I graduated from college in 1994, during a recession. I remember the overriding tone of the commencement speeches on graduation day as being loaded with pep talks and loosely veiled in jokes about what Liberal Arts majors were going to do in the real world when there were no jobs.
I was pretty nervous about graduating, finding my path, earning a living -- I’ll admit it. I wanted nothing more than to return to college for another year, and stay safe in my cocoon of higher education while the world and its finances all figured itself out.
Certainly this year’s graduates have heard similar pep talks and loosely veiled jokes, plus, I’d imagine, a more than a few blunt forecasts of their dismal near-term opportunities. The class of 2009 can’t just sit and wait for the job market to recover as we did in the middle 90s, they will need to help redefine it.

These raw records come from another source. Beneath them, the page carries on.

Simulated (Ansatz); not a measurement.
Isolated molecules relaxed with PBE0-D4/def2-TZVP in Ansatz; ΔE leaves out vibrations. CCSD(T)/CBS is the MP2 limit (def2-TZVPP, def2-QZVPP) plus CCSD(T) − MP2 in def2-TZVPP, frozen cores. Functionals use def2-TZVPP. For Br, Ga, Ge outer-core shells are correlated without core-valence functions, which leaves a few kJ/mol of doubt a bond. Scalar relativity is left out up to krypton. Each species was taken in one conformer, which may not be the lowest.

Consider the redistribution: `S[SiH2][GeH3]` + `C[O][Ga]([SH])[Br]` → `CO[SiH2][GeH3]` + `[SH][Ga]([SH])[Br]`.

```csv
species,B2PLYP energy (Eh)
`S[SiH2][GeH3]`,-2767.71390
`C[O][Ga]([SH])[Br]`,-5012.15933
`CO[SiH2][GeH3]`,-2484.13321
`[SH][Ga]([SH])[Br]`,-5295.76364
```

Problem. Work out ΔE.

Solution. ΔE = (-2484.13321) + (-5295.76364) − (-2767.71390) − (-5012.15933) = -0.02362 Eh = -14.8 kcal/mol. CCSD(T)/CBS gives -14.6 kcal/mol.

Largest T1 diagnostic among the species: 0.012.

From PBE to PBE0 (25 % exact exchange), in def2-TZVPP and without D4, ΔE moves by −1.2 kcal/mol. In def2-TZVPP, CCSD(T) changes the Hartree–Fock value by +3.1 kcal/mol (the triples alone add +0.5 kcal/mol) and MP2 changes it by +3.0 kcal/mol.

As if figuring out what one wants to be in life isn’t hard enough; now forging an unchartered path gets thrown in the mix as well. No pressure.
Some will find this daunting. Others will rise to the challenge. Both reactions seem pretty normal to me.
Theirs is a future where improvisation is a marketable skill. Where creativity, the willingness to take risks, and the ability to respond quickly may be the key to their success.
Their future, in many ways, is probably completely counter to how you’ve survived in the workforce. So how do you help them through it?
My gut-instinct-only two cents is this: if there is a teenager on your couch right now who needs a pep talk – a real parental, friend-like pep talk, not the commencement speech variety – throw all your own preconceived ideas out the window and figure things out together.
Whatever choices the recent college grad makes – whether to explore new business models, be entrepreneurs, help save the planet or get a graduate degree – the message that matters most has to be that the possibilities are theirs to own, and that the only “bad” choice is allowing fear to stop them from exploring.
Who knows, maybe some of their journey will inspire the next chapter of your own.